• Much of the auto industry is spending big to optimize EV batteries.
  • Lucid CEO Peter Rawlinson said the battery isn't what the industry needs to prioritize.
  • "The car has the range, not the battery," Rawlinson said.

Automakers and startups are investing billions of dollars in batteries in the hopes that new or revamped chemistries, materials, and manufacturing processes will give them a leg up in a future where electric vehicles rule

Ford recently announced it is spending $11 billion on battery factories with partner SK Innovation. General Motors' new Wallace Battery Cell Innovation Center will aim to bring the company's new Ultium batteries to market. Startups like Sila Nanotechnologies, Addionics, QuantumScape, and SES are pulling in billions from investors who see big returns in solving battery challenges. 

Peter Rawlinson, CEO of EV startup Lucid Motors, believes this emphasis on the battery is wrong. An EV's range — and its customer appeal — he said, has little to do with how many kilowatts it hauls around.

"The battery pack is totally overrated and most people don't get it," Rawlinson told Insider. "The car has the range, not the battery," he said. "And the car has the efficiency, not the battery."

The "Dream Edition" of Lucid's first model, the Lucid Air, offers an industry-trouncing range of 520 miles. That achievement, the CEO said, is "90% not the battery and 10% the battery." 

The Air's roughly 113-kilowatt-hour battery pack is among the largest in the industry, but its size alone doesn't deliver the 520-mile figure. 

Rawlinson said that offering that kind of range hinges on mastering every element of the car, including the motors, inverter, transmission, drive shafts, tires, aerodynamics, and cooling system.
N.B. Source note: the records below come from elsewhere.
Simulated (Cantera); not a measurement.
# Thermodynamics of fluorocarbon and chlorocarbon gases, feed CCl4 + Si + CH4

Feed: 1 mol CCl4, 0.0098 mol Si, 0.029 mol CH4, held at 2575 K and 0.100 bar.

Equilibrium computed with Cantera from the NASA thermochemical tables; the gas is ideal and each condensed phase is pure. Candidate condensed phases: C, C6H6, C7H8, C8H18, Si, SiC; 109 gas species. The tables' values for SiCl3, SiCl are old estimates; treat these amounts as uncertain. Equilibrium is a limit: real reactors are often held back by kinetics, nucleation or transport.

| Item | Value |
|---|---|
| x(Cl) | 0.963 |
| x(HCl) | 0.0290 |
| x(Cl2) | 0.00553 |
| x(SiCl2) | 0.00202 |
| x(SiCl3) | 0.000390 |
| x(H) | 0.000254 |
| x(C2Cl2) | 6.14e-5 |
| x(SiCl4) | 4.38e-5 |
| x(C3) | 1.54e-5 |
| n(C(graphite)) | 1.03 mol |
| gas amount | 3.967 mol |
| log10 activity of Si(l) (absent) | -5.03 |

"You could put the most rubbish battery in a Lucid Air and it would still go farther than anyone else because the rest of the car is so damned efficient," he said. "If you put the same capacity battery from anything else in there, it would still go 500 miles, as long as it's got that capacity."

Lucid just began rolling cars off production lines in Casa Grande, Arizona, and plans to begin customer deliveries sometime this month.